Radical professionalism, facilitative practice

Here we look at the historical emergence of relations of activist production in the cultural landscape, as seen from the baby-boomer generation.

My perception of radical professionalism emerged simultaneously from theorisations and from participating in formations; this itself is probably a characteristic of this historical movement in this emergent class-fraction. The theorisations of emergent practice included, diversely . .

- 70s’ accounts like Gorz on ‘the new working class’ and the Ehrenreichs on ‘the professional-managerial class’ \[Gorz xxx, Ehrenreich & Ehrenreich xxx]

- broadly post-colonial projects of radical literacy like Freire and Illich \{Freire xxx, Illich xxx}, and

- my own historical investigation \[Hales 1978, *Operational research and the forces of production - A Marxist analysis of science and ideology* xxx] of an inter-war ‘Left scientists’ movement in Britain. (JD Bernal was a prominent figure \[Werskey 2007]). This 'progressive' movement evolved into post-war managerialist, neo-Fabian formations in ‘management science’ and the management of innovation (the kinds of phenomenon which, within socialist culture, Stephen Yeo tags as its ‘collectivist’ streams \[Yeo xxx, *Three socialisms*]).

The 70s’ radical-professional formations included . . - radical science, radical philosophers, radical economists, radical educators, radical midwives, radical planners, radical technology and many other self-designated radical movements; - the campaign around the forces of production in Lucas Aerospace and other rank-&-file trade union ‘alternative strategy’ ventures; but most immediately - a distributed community of workers in British trade-union and community research and information centres (including law centres) such as Leeds TUCRIC and Coventry Workshop (which latter arose from an important Home Office-funded anti-poverty programme, the Community Development Project \[CDP xxx]). In the USA, similar forces and facilitative aesthetics were at work, for example in the formation of the Highlander Folk School during the Depression, which during the 50s and into the 60s (as Highlander College) schooled a significant cohort of leaders and pioneers in the civil rights movement.

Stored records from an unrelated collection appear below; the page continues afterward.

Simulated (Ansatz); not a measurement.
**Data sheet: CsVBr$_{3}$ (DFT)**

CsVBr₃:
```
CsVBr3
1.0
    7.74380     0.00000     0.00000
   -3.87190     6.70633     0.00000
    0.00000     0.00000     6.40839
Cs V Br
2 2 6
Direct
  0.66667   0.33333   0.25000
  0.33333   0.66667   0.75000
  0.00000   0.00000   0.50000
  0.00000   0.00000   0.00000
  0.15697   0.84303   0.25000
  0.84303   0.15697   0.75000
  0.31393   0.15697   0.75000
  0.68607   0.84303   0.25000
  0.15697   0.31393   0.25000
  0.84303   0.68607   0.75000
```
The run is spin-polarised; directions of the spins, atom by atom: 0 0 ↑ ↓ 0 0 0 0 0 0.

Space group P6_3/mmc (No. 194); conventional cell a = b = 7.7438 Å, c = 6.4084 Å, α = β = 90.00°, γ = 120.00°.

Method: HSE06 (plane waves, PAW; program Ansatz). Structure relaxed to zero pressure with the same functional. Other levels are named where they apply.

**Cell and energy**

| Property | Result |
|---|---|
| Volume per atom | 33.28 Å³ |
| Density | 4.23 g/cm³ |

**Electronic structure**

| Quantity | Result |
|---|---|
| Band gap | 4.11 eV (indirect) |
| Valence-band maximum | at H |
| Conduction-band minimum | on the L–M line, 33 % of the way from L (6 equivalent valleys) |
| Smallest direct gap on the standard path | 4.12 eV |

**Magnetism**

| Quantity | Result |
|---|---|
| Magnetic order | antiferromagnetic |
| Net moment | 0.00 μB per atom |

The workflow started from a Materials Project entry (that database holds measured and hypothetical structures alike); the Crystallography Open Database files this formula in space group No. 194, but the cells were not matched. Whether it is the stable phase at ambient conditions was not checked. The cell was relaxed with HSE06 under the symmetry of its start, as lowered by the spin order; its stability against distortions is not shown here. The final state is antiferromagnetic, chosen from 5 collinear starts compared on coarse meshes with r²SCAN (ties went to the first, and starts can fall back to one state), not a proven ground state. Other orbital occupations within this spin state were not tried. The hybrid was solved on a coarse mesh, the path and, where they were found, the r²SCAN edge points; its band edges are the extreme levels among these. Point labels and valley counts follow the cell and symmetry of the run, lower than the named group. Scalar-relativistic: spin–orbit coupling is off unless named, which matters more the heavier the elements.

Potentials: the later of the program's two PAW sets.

This latter ‘community development’ culture was significantly and self-consciously mobilised in the Industry and Employment formation at the GLC in the 80s, in the popular planning unit and the community development unit, alongside the academic Left economists who might have been more conventionally obvious recruits. At the Enterprise Board (the GLC’s investment bank) this culture of facilitative process was sometimes dismissively referred to as ‘the sociologists at the GLC’, but its exclusion from the bank was one of the latter’s errors of self-identification, I think.

This had consequences, for example, in the tech-centredness and lack of direction of most of the Technology Networks that were founded on an awkward adaptation of the Lucas stewards' ‘product’ vision.

By the time the 80s’ GLC adventure was under way, I was very aware (as manifest in 1980’s LTW) that a genre and a skillset of rank-&-file *facilitation* was emergent, among formally educated young people who might otherwise be expected to be climbing corporate ladders. This resonated too, with strands of practice more corporately oriented and professionalist, originating in a preceding generation, like ‘action research’, and ‘behaviour in groups’ in organisation development (arising jointly in the 40s and 50s in the US - eg Kurt Lewin - and at the Tavistock Institute in Britain).

I felt, and continue to feel, that this culture of **skilled facilitative capability and intention**, in support of the self-making and self-organising of formations of ‘ordinary working people’, is one of the great political-cultural innovations of the post-war, education-boom, activist generation; and that it has a lot of legs, still. Broadening this out, I have a sense of a family of emergent altered relations of production, in the field of cultural production, over a period of a couple of hundred years. Making a living economy needs to discover how to systematically mobilise all of these, in a radically altered mode of cultural production.